Jerry Jones is a little older, but he’s not yet on Al Davis watch. So there was never a chance he was going to make the absurd move of trading two first rounders to get into Darren McFadden territory. It’s a good thing too, because there’s a reason why people have said McFadden might not have been the best running back on his own team at Arkansas, and that reason was RB Felix Jones. Jones might be a step slower, but he’s shown the ability to forego a lot of the dancing that made McFadden great, embracing a one cut and GO style that made him an ideal punt returner and a change of pace back with starting back numbers. End result: As soon as teams get used to bracing for impact against Marion Barber, Felix Jones will be the one step quicker that throws a defense’s rhythm off. Less sexy (though perhaps more important), Mike Jenkins tightens up a pass defense that seemed vulnerable when games turned into shootouts, meaning that there could be a little less pressure on the offense…particularly if a certain strip club aficionado is allowed to play ball…
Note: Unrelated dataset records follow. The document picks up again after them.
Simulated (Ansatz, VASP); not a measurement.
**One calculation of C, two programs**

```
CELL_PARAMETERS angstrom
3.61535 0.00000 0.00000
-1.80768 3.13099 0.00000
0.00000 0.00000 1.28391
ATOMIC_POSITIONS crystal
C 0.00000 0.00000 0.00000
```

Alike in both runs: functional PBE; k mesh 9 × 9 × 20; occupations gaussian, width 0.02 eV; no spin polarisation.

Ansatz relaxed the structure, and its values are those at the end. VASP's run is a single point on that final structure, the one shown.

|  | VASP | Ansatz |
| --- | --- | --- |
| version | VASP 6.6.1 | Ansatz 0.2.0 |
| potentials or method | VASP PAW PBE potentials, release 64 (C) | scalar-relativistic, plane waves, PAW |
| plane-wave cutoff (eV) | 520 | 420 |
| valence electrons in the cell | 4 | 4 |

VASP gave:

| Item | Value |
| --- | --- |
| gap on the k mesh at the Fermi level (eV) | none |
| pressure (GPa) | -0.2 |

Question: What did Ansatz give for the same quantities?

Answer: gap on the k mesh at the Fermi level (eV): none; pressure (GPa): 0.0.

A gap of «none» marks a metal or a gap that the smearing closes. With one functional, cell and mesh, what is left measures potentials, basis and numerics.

The trouble with getting older is that you get stuck on things, and Jerry Jones’s thing this year was Arkansas. So while there was no chance of Jones making the extremely dumb move of trading up for McFadden, he may have made the mildly dumb move of picking up Felix Jones ahead of two running backs who actually started for their respective teams in Chris Johnson and Rashard Mendenhall. Either one of those two could have been faster, stronger, and certainly more battle tested than Jones, who had about as many carries as I did in college. It’s also worth wondering why the team passed up the opportunity to turn an already special pass offense (4th best in the league) into something potentially amazing by picking up one of the tragically unloved receiving prospects available in the first round.
New York Giants:
S Kenny Phillips is going to tighten up a defensive secondary that wound up being held together by pleasant thoughts and children clapping. Still, the most interesting move for this team, and potentially the entire draft, is picking up QB Andre Woodson late on the second day. With Eli Manning well established as the starter under center, Woodson will have plenty of time to correct the quirks and hitches that kept his tremendous physical and mental upside from being drafted sooner.
One of the things that made this team so scary last season was their ability, when Manning was on target, to move the ball offensively in a number of ways. The trouble is that next year, this receiving corps starts to look a lot more ordinary outside of Plaximum Power. Steve Smith is best as a third option, David Tyree really needs to ponder the phrase “quit while you’re ahead,” Sinorice Moss is less talented than older brother Santana (just writing that made me feel bad), Jeremy Shockey is subtraction by addition, and Amani Toomer is only good for entertaining the kids with his stories about the Cold War. Picking up WR Mario Manningham, a slow, undersized WR with inflated college stats and a rep for being a nightmare with the media (gee, that’ll work well in New York…) was not the best option available a position of impending need.
In a West Coast offense, with plenty of targets around, WR DeSean Jackson is a potential steal in the second round thanks to his ability to dramatically change Philly’s return game. Also, thanks to the emphasis on quick passes and multiple WR sets, Jackson’s size may be less of a factor working against him, and his ability to burn one on one matchups consistently could shine through. While I didn’t like Jackson as a prospect, he may have inadvertently fallen to the perfect place.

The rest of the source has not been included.